I’m Weird

I’m Weird

Graham MooreThe 2015 Oscars had many poignant moments for me. It’s interesting that I remember more of the extras than I do the actual movie awards. But for me,  Lady Gaga singing The Sound of Music and the moving acceptance by Julie Andrews, Patricia Arquette speaking out for equal rights for all women, which is a long time battle that is not won yet, were two that stood out to me. Something that I related to more than the others was when Graham Moore in his acceptance speech for his work in writing the script for The Imitation Game, spoke of his experience with a suicide attempt when he was 16 years old.


“When was was 16 years old I tried to kill myself because I felt weird and I felt different and I felt like I did not belong,’ said Moore who is now in his early 30s. And now, I’m standing here.”


When I was 16 years old I also felt weird. I felt isolated from the others in school. Everywhere I went I wanted to hide, to escape and to find relief. I wasn’t like the other guys at all and I certainly wasn’t like the girls, even though I felt more comfortable around them.

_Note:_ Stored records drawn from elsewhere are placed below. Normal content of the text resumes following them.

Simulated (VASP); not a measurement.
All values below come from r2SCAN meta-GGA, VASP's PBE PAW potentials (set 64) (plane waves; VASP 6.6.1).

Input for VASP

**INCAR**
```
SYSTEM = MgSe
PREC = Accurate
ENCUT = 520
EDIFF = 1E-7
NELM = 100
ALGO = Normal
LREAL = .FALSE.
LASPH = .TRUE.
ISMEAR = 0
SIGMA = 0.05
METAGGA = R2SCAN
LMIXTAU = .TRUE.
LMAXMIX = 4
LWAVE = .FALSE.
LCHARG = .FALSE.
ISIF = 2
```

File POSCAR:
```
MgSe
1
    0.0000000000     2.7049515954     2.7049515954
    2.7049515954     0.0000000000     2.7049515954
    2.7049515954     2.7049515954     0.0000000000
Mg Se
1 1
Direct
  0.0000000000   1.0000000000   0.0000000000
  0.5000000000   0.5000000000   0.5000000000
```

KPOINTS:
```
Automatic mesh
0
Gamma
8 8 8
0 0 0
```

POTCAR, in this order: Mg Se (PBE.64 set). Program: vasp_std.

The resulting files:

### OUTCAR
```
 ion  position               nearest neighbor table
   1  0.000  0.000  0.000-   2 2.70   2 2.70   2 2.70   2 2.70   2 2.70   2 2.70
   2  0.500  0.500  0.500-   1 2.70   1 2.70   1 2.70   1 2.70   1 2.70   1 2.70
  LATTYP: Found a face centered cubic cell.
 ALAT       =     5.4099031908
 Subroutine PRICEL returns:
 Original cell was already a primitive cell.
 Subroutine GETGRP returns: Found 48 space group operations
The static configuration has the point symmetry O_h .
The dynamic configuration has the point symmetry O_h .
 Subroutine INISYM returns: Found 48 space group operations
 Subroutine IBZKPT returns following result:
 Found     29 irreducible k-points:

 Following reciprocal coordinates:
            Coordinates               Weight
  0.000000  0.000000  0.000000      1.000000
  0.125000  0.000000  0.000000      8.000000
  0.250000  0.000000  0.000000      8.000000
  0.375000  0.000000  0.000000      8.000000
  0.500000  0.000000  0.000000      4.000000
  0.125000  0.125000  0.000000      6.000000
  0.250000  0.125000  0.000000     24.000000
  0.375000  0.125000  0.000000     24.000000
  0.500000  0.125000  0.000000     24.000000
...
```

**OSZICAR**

I wanted so much to become an architect but I felt stupid and believed I could never pass the prerequisite classes to sign up for architecture classes. I skipped physical education classes as much as I could and flunked it in 10th grade all because of how much I wanted to avoid being around the guys. I took “COOP, on the job training” in my senior year just so I wouldn’t have to attend school as much and I’d separate myself from more of the discomfort of High School. So I worked a full time job from m my junior year on believing I just wanted to make money and support myself. I was emotionally shut down and did everything I could to avoid the reality of my home life and my personal existence.


I wasn’t a brave soul and therefore suicide didn’t enter my mind but as I grew older and experienced even more the pain of life I began to ponder ways in which I could remove myself from this world. I thought it would be much easier to kill myself then to go on.


Several weeks ago my husband and I were babysitting our little five year old niece, Morgan. We were having loads of fun, laughing, singing goofy songs and just being crazy. At one point Morgan spoke up and said:


“I’m the weird one in my family”


I immediately responded and said,


“Morgan, I’m the weird one in my family too.”


It struck me that at my ripe old age of 60 I finally accepted that I’m weird and I always have been. I’m finally comfortable enough to reveal my quirky personality with more ease. I’ve accepted myself to a point now where I’ve begun to accept my weirdness as a positive character trait. I believe I give something to people around me that brings laughter and fun to their lives too.


Just yesterday we ate lunch with some of our church friends. I said some really crazy things, teased a friend as we often do, talked about sewing, gardening, carpentry, antique collecting, winning the lottery and many other random things that come to my head in one sitting. Yep, I’m weird!


“Stay weird, stay different, and then when it’s your turn and you are standing on this stage please pass the same message”

-Graham Moore


As I heard these words come from Graham Moore I knew they were coming with wisdom and personal life experience. He was offering hope and courage to young people who are like I was, the weird ones in their families. I wish I’d had someone who could have affirmed me when I was 16.


I’ve known some amazing, wonderful, creative, and mysterious weird people. I’ve seen how much they add to my life, to our society. It grieves me terribly to think of those who have not made it to adulthood where they can accept themselves. We are missing part of our family of diversity and I’d like to see more acceptance and support for those that are with us today.


I LOVED Lady Gaga’s performance in the Oscars. The contrast of her beautiful voice, her tribute to The Sound of Music, and her tattoos and reputation for her unique personality and intelligence. It shows something that we can all learn from. Weird people can be well appreciated by others and accepted for who they are. Even in the popularity contest of the Oscars.


I’d like us all to think of the weird people we’ve known and ask ourselves how much color and wonder they add to our lives. The next time you see one of your weird friends, please tell them how much you love them and what their weirdness adds to your life.


I can’t wait to continue to affirm our little niece in her weirdness. She is incredibly intuitive, intelligent, and adds so much color and wonder to our family’s life. I cannot imagine what it would be like if she were no longer with us. I hope she’ll grow up accepting herself as she is and that her strength will lie within her confidence to be who she is.